Hmmm, I've never seen a Captivate that was presented that way. I'm not sure the development team ever considered this.
Perhaps this will help in understanding a possible reason.
Typical Flash movies are created using vector based images. As I understand it, vector based images use computer instructions to draw the image. This means it does not suffer a bit on the quality side at any size it is presented.
On the other hand, Captivate stores everything in a Flash format, but as Raster or Bitmapped images. With a bitmapped image, you simply have a mosaic of picture elements (pixels) that when viewed together compose the image. If the image is presented at a different size than intended, the quality will suffer. The degree to which it suffers is dependent upon how large the difference is between the original or intended size and the current size. Make it smaller and things get "fuzzy" or "blurry". Make it larger and you get something called "the jaggies" as blocky pixels are added in to compensate.
Because of this, I'm proposing the developers never considered a dynamic resize or full screen option.
Who knows, perhaps one of the Captivate development team is lurking and will pop in with more.
Hi Rick, thanks for the information. I am using the software to create "passive" screencast demonstrations. My hope was that, since it is an SWF to begin with, I could use the normal parameters of the Flash player.

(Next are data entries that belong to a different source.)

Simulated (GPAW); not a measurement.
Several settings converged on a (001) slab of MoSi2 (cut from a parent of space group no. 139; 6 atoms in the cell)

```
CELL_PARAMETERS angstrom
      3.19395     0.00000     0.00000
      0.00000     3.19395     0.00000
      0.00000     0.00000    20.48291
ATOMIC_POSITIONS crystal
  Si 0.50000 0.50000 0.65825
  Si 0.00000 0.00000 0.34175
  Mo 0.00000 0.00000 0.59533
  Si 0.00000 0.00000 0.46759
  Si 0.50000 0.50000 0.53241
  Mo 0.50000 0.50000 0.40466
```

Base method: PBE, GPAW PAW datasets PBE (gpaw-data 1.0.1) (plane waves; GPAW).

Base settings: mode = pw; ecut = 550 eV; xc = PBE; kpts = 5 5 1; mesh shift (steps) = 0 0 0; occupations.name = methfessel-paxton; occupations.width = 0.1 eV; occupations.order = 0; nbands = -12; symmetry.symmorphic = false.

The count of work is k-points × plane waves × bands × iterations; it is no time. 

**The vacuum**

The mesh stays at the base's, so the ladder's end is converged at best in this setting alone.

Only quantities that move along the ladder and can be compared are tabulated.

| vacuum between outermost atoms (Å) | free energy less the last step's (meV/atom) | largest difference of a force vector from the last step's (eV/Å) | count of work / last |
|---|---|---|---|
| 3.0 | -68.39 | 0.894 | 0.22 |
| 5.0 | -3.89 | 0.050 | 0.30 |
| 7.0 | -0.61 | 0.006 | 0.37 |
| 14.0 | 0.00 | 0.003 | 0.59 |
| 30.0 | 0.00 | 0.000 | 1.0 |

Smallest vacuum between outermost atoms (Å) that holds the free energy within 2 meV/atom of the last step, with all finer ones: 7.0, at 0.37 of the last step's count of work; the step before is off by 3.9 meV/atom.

An example of what I want to accomplish is actually the video on the Adobe Captivate Product Demos page, which is part of why I am confused:
Since the demo uses the fullscreen feature, I made an assumption that the demo was created using the product itself.
I have found a workaround on the Captivate blog and devnet, but was hoping to use it as a last resort. The sources recommend publishing the project to AVI and then uploading to Youtube:
If your or anyone else has further advice so that I can host the file myself and not be forced to use Youtube, it would be greatly appreciated.
Sorry, but I think what is outlined in the Developer Center articles will be what you have to do.
Adobe is fantastic and creates some terrific stuff. I'm sure they want to showcase what their products are capable of. Unfortunately, when they put all the whiz bang stuff on pages like what you linked to, it provides somewhat of a false illusion that what is being described can do this right out of the box.
As we all know, Adobe has vast resources and some really creative folks there that create amazing things.